Having just read the comments on the FP article about John Oliver and his fuck barrel I decided to share with you the grounds for prosecution regarding speeding in the UK. Let me know how where you live compares.

First things first. If you are speeding in the UK, you don't automatically get a ticket. The Association of Chief Police Officers (ACPO) has issued speed enforcement policy guidance, which suggests that enforcement will normally occur when a driver exceeds the speed limit by a particular margin. This is normally 10 per cent over the speed limit plus 2 mph. It also sets guidelines for when it would not be appropriate to issue a fixed penalty notice but to issue a court summons instead (see below). Note that these are guidelines and that a police officer has discretion to act outside of them providing he acts fairly, consistently and proportionately.


Speed limit: 20 mph

ACPO charging threshold: 24 mph

Summons: 35 mph

Speed limit: 30 mph

ACPO charging threshold: 35 mph

Summons: 50 mph

Speed limit: 40 mph

ACPO charging threshold: 46 mph

Summons: 66 mph

Speed limit: 50 mph

ACPO charging threshold: 57 mph

Summons: 76 mph

Speed limit: 60 mph

ACPO charging threshold: 68 mph

Summons: 86 mph

Speed limit: 70 mph

ACPO charging threshold: 79 mph

Summons: 96 mph

So I can creep over the limit without concern. it is however worth noting that in the UK it is not cops on the side of the road that catch you most, it's cameras. The cameras are usually sign posted and covered in a yellow reflective coating so if you get caught by one you are just unlucky but still people do caught, every day. Recently other less overt types of camera have appeared on motorways and are causing a fuss in the media as more and more inattentive drivers are caught breaking the law.

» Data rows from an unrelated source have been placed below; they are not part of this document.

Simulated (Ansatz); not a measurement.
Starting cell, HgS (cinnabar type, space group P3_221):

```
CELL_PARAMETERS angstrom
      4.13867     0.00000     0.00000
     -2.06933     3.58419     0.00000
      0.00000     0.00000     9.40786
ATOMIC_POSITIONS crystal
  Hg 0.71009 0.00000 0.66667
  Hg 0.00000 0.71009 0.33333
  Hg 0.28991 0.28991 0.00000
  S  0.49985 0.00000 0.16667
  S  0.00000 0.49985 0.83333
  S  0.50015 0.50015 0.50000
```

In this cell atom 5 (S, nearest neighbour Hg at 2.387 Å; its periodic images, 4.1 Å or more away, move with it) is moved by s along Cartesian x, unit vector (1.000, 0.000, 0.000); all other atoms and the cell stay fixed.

Another breed of camera used to enforce speeds are the average speed cameras that time you point to point and calculate your average speed. These are used typically when lengthy road work is being undertaken to protect workers (though the limit is fixed even when no workers are present. I believe these adhere to the ACPO thresholds but I've never been caught by one, so I don't know.


The issue with enforcement by camera is that there is no discretion involved, the camera never cuts you a break. You can appeal but you probably can't get out of it. To date, I've never been prosecuted for a motoring offence but I have had run ins with the police, One of these was regarding my speed. One rainy night, I had just dropped a friend home from the pub and was pulling out on to a main road as I normally would (not slowly, but not like a maniac) and continue down this 30mph road at about 30-35. I look in my rearview and see some headlights in the distance approaching rapidly, they get reasonably close then flick on the blue lights. I pull over quickly and safely, I was told I exited a corner too quickly and sped away at "over 40", as I was out at night a young man and they thought I was driving poorly, the next question was "where have you come from?" to which I replied "the pub". They quickly produced a breathalyser and I provided a breath test and I made small talk with them (two ladies) and the result came back as a zero (I'm practically tee total anyway) and I was allowed on my way with no ticket. Discretion is nice because if you ain't an ass you'll get cut a break.


If you get a ticket you will not only receive a fine, but also penalty points on your licence. in the UK a driver is permitted to accrue 12 points on their licence before losing it for a period of time (begins with a six month ban) and the severity of speeding offences dictate how many points are given. for low level speeding offences it is 3 points with a £100 fine, if you are a first time offender you also have the option to forgo the points and pay a similar amount to go to a police run "speed awareness course" this is appealing as the points will increase your insurance premiums. As speed increases points and fines do too up to a maximum of 6 points and £2500. If you don't pay the fine, you'll go to court and be made to pay, if it's difficult for you to pay the court will work out a payment plan with you.

Points are also given if your tires are defective or you don't have insurance. So if say for example you have a bald tyre, no insurance and get pulled over doing 40 in a 30, you could be banned from driving for six months. Another fact that might surprise you is that not all police cars in the the UK carry speed recording equipment, A local area car will likely be a low powered hatch and it isn't deemed necessary for them to carry speed equipment and it is typically reserved for traffic cars like Jags, BMW, Audi, Mercedes and Skodas.


So, I ask how does this compare to your locale?